Proposal: Snapshot cloning

From: Jan Wieck <JanWieck(at)Yahoo(dot)com>
To: PostgreSQL Development <pgsql-hackers(at)postgresql(dot)org>
Subject: Proposal: Snapshot cloning
Date: 2007-01-26 03:19:06
Message-ID: 45B9732A.10201@Yahoo.com
Views: Raw Message | Whole Thread | Download mbox | Resend email
Thread:
Lists: pgsql-hackers

Granted this one has a few open ends so far and I'd like to receive some
constructive input on how to actually implement it.

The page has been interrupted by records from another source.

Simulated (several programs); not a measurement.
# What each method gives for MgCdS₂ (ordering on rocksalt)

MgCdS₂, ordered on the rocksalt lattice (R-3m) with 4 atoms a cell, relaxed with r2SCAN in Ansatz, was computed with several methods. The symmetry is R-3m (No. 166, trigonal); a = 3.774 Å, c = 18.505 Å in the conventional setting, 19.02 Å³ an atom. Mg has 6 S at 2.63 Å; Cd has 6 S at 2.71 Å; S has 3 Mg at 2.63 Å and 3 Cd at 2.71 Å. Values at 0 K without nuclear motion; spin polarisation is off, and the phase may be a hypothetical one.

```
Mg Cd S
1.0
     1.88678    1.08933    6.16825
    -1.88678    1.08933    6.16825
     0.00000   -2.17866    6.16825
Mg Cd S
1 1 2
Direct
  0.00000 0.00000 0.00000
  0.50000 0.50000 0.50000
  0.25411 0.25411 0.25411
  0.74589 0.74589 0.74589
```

The idea is to clone an existing serializable transactions snapshot
visibility information from one backend to another. The semantics would
be like this:

backend1: start transaction;
backend1: set transaction isolation level serializable;
backend1: select pg_backend_pid();
backend1: select publish_snapshot(); -- will block

backend2: start transaction;
backend2: set transaction isolation level serializable;
backend2: select clone_snapshot(<pid>); -- will unblock backend1

backend1: select publish_snapshot();

backend3: start transaction;
backend3: set transaction isolation level serializable;
backend3: select clone_snapshot(<pid>);

...

This will allow a number of separate backends to assume the same MVCC
visibility, so that they can query independent but the overall result
will be according to one consistent snapshot of the database.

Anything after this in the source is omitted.